A Light Lesson

As a child I spent many hours sequestered on a hillside, under a tree, in a bedroom, reading fables. I liked the ones that clearly detailed the moral to the story at the end. I think that was because they seemed so nicely complete to me, and that they were usually so far out of my grasp to understand. This meant that I was promised to have so much more to learn in this great wide and ready-to-be-explored world.
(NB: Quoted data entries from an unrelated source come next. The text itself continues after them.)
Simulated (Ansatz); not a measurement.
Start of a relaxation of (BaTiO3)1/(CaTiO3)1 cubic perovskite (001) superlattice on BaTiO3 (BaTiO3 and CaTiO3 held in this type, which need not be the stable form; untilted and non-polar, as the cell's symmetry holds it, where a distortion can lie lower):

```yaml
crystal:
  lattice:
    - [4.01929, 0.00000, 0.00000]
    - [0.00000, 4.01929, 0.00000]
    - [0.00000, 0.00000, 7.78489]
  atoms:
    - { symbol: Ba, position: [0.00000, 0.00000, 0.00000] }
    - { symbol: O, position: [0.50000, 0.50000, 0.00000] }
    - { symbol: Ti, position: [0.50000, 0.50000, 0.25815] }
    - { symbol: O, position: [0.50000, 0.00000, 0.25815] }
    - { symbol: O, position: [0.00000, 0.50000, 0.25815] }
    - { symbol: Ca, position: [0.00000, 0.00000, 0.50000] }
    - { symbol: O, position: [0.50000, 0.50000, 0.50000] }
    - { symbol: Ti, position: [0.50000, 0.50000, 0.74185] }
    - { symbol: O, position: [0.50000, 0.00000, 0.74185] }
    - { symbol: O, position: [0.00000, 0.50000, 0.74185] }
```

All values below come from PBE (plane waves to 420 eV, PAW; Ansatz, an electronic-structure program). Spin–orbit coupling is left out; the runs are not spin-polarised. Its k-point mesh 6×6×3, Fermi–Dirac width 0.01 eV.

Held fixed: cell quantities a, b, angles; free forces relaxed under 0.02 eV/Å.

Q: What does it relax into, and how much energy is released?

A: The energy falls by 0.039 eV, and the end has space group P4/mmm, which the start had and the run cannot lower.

In today’s post I’ve written just such a fable about my unending curiosity over the tiny featherweight giants that buzz through our world known as the hummingbirds. You will find a moral at the end of the tale, but I know it won’t be too high for your understanding. It will simply be illuminating about an ounce-weight little bird and what his God-given neon colors of light can teach us:

Once upon a time there was a regal hummingbird named Renaldo the Resplendent. In all the field guides of the land of Buzzburgh it was said that he was the most highly-stylized in coloration, that his bill was the envy of all the great sword-designers of the kingdom, and that he was dubbed the most truculent of warriors due to his monumental size, being that he was only an inch and a half long. His type was that known as the Fuchsia-Tufted Star Throat, and as you will see he easily fit his description, and more, as he used all the weaponry available to his species to overcome a foul foe.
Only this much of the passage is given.